Enforcement of Covenants. The Executive acknowledges that he/she has carefully read and considered all the terms and conditions of this Agreement, including the restraints imposed upon him/her pursuant to Sections 7 and 8 hereof. The Executive agrees that said restraints are necessary for the reasonable and proper protection of the goodwill, Confidential Information and other legitimate interests of the Company and its Affiliates and that each and every one of the restraints is reasonable in respect to subject matter, length of time and geographic area. The Executive further acknowledges that, were he/she to breach any of the covenants contained in Sections 7 or 8 hereof, the damage to the Company would be irreparable. The Executive therefore agrees that the Company, in addition to any other remedies available to it, shall be entitled to preliminary and permanent injunctive relief against any breach or threatened breach by the Executive of any of said covenants, without having to post bond, together with an award of its attorneys’ fees incurred in connection with securing any relief hereunder. The parties further agree that, in the event that any provision of Section 7 or 8 hereof shall be determined by any court of competent jurisdiction to be unenforceable by reason of its being extended over too great a time, too large a geographic area or too great a range of activities, such provision shall be deemed to be modified to permit its enforcement to the maximum extent permitted by law. The Executive agrees that the Non-Competition Period and Non-Solicitation Period shall be tolled, and shall not run, during any period of time in which he/she is in violation of the terms thereof, in order that the Company and its Affiliates shall have all of the agreed-upon temporal protection recited herein. Each of the Company’s Affiliates shall have the right to enforce all of the Executive’s obligations to that Affiliate under this Agreement, including without limitation pursuant to Section 7 or 8 hereof. No breach of any provision of this Agreement by the Company, or any other claimed breach of contract or violation of law, or change in the nature or scope of the Executive’s employment or other relationship with the Company or any of its Affiliates, shall operate to extinguish the Executive’s obligation to comply with Sections 7 and 8 hereof.

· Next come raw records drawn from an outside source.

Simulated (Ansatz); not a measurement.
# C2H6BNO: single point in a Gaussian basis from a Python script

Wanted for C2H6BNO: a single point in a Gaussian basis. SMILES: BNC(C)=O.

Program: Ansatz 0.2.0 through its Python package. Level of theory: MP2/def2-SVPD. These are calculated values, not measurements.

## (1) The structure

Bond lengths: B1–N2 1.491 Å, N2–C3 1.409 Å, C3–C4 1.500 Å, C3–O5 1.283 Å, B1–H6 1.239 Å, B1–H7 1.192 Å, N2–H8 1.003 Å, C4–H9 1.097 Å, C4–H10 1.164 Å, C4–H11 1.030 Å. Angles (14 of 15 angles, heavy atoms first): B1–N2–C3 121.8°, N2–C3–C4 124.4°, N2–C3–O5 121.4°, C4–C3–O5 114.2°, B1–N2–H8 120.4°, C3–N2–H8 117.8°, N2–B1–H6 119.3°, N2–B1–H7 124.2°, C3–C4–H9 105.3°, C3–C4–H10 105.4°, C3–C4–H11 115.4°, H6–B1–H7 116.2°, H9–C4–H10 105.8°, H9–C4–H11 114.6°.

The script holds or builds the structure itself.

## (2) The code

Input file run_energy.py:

Enforcement of Covenants. The Executive acknowledges that he/she has carefully read and considered all the terms and conditions of this Agreement, including the restraints imposed upon him/her pursuant to Sections 7 and 8 hereof. The Executive agrees that said restraints are necessary for the reasonable and proper protection of the goodwill, Confidential Information and other legitimate interests of the Company and its Affiliates and that each and every one of the restraints is reasonable in respect to subject matter, length of time and geographic area. The Executive further acknowledges that, were he/she to breach any of the covenants contained in Sections 7 or 8 hereof, the damage to the Company would be irreparable. The Executive therefore agrees that the Company, in addition to any other remedies available to it, shall be entitled to preliminary and permanent injunctive relief against any breach or threatened breach by the Executive of any of said covenants, without having to post bond, together with an award of its attorneys’ fees incurred in connection with securing any relief hereunder. The parties further agree that, in the event that any provision of Section 7 or 8 hereof shall be determined by any court of competent jurisdiction to be unenforceable by reason of its being extended over too great a time, too large a geographic area or too great a range of activities, such provision shall be deemed to be modified to permit its enforcement to the maximum extent permitted by law. The Executive agrees that the Non-Competition Period and Non-Solicitation Period shall be tolled, and shall not run, during any period of time in which he/she is in violation of the terms thereof, in order that the Company and its Affiliates shall have all of the agreed-upon temporal protection recited herein. Each of the Company’s Affiliates shall have the right to enforce all of the Executive’s obligations to that Affiliate under this Agreement, including without limitation pursuant to Section 7 or 8 hereof. No breach of any provision of this Agreement by the Company, or any other claimed breach of contract or violation of law, or change in the nature or scope of the Executive’s employment or other relationship with the Company or any of its Affiliates, shall operate to extinguish the Executive’s obligation to comply with Sections 7 and 8 hereof.
Enforcement of Covenants. The Executive acknowledges that she has carefully read and considered all the terms and conditions of this Agreement, including the restraints imposed upon him/her pursuant to Sections 7 and 8 hereof. The Executive agrees that said restraints are necessary for the reasonable and proper protection of the goodwill, Confidential Information and other legitimate interests of the Company and its Affiliates and that each and every one of the restraints is reasonable in respect to subject matter, length of time and geographic area. The Executive further acknowledges that, were she to breach any of the covenants contained in Sections 7 or 8 hereof, the damage to the Company would be irreparable. The Executive therefore agrees that the Company, in addition to any other remedies available to it, shall be entitled to preliminary and permanent injunctive relief against any breach or threatened breach by the Executive of any of said covenants, without having to post bond, together with an award of its attorneys’ fees incurred in connection with securing any relief hereunder. The parties further agree that, in the event that any provision of Section 7 or 8 hereof shall be determined by any court of competent jurisdiction to be unenforceable by reason of its being extended over too great a time, too large a geographic area or too great a range of activities, such provision shall be deemed to be modified to permit its enforcement to the maximum extent permitted by law. The Executive agrees that the Non-Competition Period and Non-Solicitation Period shall be tolled, and shall not run, during any period of time in which she is in violation of the terms thereof, in order that the Company and its Affiliates shall have all of the agreed-upon temporal protection recited herein. Each of the Company’s Affiliates shall have the right to enforce all of the Executive’s obligations to that Affiliate under this Agreement, including without limitation pursuant to Section 7 or 8 hereof. No breach of any provision of this Agreement by the Company, or any other claimed breach of contract or violation of law, or change in the nature or scope of the Executive’s employment or other relationship with the Company or any of its Affiliates, shall operate to extinguish the Executive’s obligation to comply with Sections 7 and 8 hereof.